Survey banner
The Dataiku Community is moving to a new home! New posts are now disabled and the community will shortly be in temporary read only mode: LEARN MORE

Matching value from different row based on condition

Solved!
SanderVW
Level 3
Matching value from different row based on condition

Hi, I am trying to add a new column containing a certain value that is the same for each group. The problem is that this value is originally saved in one row of that group and I do not know how to extract this.

For example, if I have the following dataset:

GroupRoleValue
ALead1
AMember2
BLead3
BMember4


I would like to calculate a row that has the value of the 'lead' of the group that the row is in, like this:

GroupRoleValueLeader_value
ALead11
AMember21
BLead33
BMember43


Does anyone know a good method for this? Preferably one that can be implemented in a prepare recipe. I tried to do this using a new column where only the value from 'lead' rows are saved and then fill that column using the previous value but here I run into issues if there are more than one groups due to sorting. Thanks in advance for any advice!


Operating system used: Windows

0 Kudos
1 Solution
me2
Level 3

Another way to do it requires a few steps so might not be the most efficient way:

1) Extract new table that only has the Group and Values only for Role == Lead.  You can use Prepare or Split recipes (Role is the key used to split).  Unless you have a need for the member values, using Split would create a table that isn't used upstream.

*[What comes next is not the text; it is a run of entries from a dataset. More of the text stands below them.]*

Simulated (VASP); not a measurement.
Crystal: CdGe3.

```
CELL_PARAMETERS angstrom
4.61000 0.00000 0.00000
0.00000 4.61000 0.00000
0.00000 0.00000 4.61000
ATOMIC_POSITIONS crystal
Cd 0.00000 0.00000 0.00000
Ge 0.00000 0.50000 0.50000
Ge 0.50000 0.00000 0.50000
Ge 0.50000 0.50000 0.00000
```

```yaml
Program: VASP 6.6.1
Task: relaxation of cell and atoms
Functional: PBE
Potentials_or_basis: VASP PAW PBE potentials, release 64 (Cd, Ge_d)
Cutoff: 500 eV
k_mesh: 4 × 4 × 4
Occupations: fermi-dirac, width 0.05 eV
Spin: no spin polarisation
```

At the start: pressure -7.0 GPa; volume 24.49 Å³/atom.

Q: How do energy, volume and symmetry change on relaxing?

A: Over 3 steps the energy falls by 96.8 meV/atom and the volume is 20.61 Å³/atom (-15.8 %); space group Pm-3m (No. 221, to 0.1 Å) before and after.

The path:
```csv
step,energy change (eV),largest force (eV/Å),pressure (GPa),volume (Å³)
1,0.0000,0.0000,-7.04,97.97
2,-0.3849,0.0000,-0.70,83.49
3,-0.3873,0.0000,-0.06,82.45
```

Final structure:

2) Join the tables using Left join from old table to new table.  Bring back the value but rename it "Leader_Value".  The join is just using Group so you will get the value regardless of the Role value.

I hope that help!

View solution in original post

7 Replies
Turribeach

Use a Window Recipe and then on aggregations use either Lead or Lag to get to the previous row. Make sure you sort your dataset in the recipe for consistent results. 

SanderVW
Level 3
Author

Thank you, this seems promising. I am running into the issue though that a lag function does not fill the entire group as it only fills up one cell. This also overwrites the 'lead' row with a previous value that it should not get. Is there a way to fill up the entire window with the same value?

Or do you alternatively know if there is a solution that would work in a prepare recipe? This would be best as I would prefer to keep the flow as concise as possible. 

0 Kudos
imanousar
Level 3

You can use a prepare recipe:

Step 1) Create Column with Formula 

 Output Column: Leader_value

 Formula: if( where == 'Lead', Value, '')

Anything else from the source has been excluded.